24 hours in Seville

Now why would you be spending only one night in Seville, if you are a traveler in your right mind?

It may be because, like us, you wanted to cram in as much as possible of the best of all that Spain has to offer, within a 10-day trip across the country.

Because a) taking more time off was just not doable due to work demands. And b) when might you next be able to make the 20-hour journey, is anyone’s guess. Also c) so that you can get a flavour of different regions to plan better for an extended and more leisurely future trip, whenever that may be.

So, 24 hours it is, and the question is – how are you going to spend it?

  1. Marvel at the varied and extravagant architecture of the Real Alcazar

After having recently re-visited the famous Mughal monuments of Agra, I wasn’t sure I would be impressed by the architecture in Spain. Obviously, I hadn’t done my research properly.

A walk through the Real Alcazar, one of the oldest royal residences in Europe, is like walking through different cultures and eras – the collection of buildings that make it up vary so much in style and architecture – a testament to the region’s history.

The sections built in mudejar style, with the intricate detailing on the walls, floors and ceilings, could keep you enthralled for days on end.

In spring, the bright purple blooms of the jacaranda trees add a beautiful splash of colou to the lovely gardens.

  1. Take in the stunning views of this white, yellow and brown city from the top of the Giralda

Standing in the snaking queue to gain entry to the Seville Cathedral, I struggled to appreciate the beauty of the exterior façade. Gothic architecture isn’t my cup of tea. The interior, though was very impressive in its scale.

The legend goes that when they started planning it, the members of the cathedral chapter said, “Let us build a church so beautiful and so grand that those who see it finished will think we are mad”. Today, this church houses the remains of Christopher Columbus and stands as the world’s largest cathedral.

The best part however, is the climb up to the top (relatively easy slope, not steps) of the Giralda, the former minaret of the mosque that stood on this site, which was later converted into a bell tower.

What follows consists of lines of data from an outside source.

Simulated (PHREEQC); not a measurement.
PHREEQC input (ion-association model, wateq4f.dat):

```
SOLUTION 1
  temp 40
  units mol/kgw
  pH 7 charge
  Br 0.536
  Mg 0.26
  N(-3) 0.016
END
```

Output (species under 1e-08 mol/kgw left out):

Seville-10The city extends below – the brown tiled-roof buildings and historic churches of the congested Jewish quarter, giving way to newer buildings and modern structures further away.

  1. Get lost in the labyrinth streets of the Barrio de Santa Cruz

As we made our way to our intended dinner destination, navigating the Barrio de Santa Cruz using a map, was about as fruitful as looking for a parking spot in Wanchai on a weekend.

In medieval times, this neighbourhood was the Jewish quarter, where the entire Jewish population of the city had been concentrated by Ferdinand III of Castille, when he captured it.

The maze of narrow cobble-stoned streets, with colorful architecture, beautiful plazas, vibrant shops and character-laden bars around every corner makes for a glorious stroll.

You might just forget what your destination was, and simply give in to the charms of the journey.

  1. Be mesmerized by an adrenalin-producing Flamenco performance

Hubby was convinced that I was dragging him to some “tourist trap” operation. After the first act, he admitted that he had to eat his words.

Flamenco’s origins are unclear, except that it grew out of the music and dance styles of Roma and Andalucian people. While the word traditionally conjures up images of female dancers in long layered gowns, the musicians, singers as well as the male dancers also play an integral part in the performances.

The style of Flamenco songs can vary from heart-achingly serious to upbeat and frivolous. An impossibly energetic dance performance to the blood-rushing sounds of a guitar accompanied by tapping feet, clapping hands and clicking castanets is sure to transport you into an ecstatic reverie.

Don’t ask how it happens, but merely watching may leave you exhausted by the end of it.

  1. Taste some of Andalucia’s best tapas

Our first encounter with Andalucian tapas at a highly recommended restaurant, had left us sadly disappointed, and we were worried that San Sebastian had spoiled us. Thankfully, our next meal at the bustling Bar LaBulla restored our faith in the city’s culinary skills.

As with many other countries, the cuisine of Spain varies significantly from region to region. Paella is not the national dish, and “Spanish tapas” is a term about as descriptive as “Indian breads”.

Given the varied topography, Andalusian cuisine itself is quite varied. Some famous dishes are piscaito frito (fried fish. Actually any form of seafood, deep fried), salmorejo cordobes (a cold mixture of tomato and bread), gazpacho (a cold soup of tomato, vegetables, vinegar, olive oil, etc.), etc.

Don’t try to decipher the menus and ask your waiter to recommend house specialties. And to celebrate being in the region that is home to bullfighting, try bull’s tail.

And here’s something extra. If you happen to visit the day after the city’s beloved football team wins the UEFA Europa League Final, you can join the hordes of fans across all ages congregating on the streets, to revel and give their heroes a warm welcome home.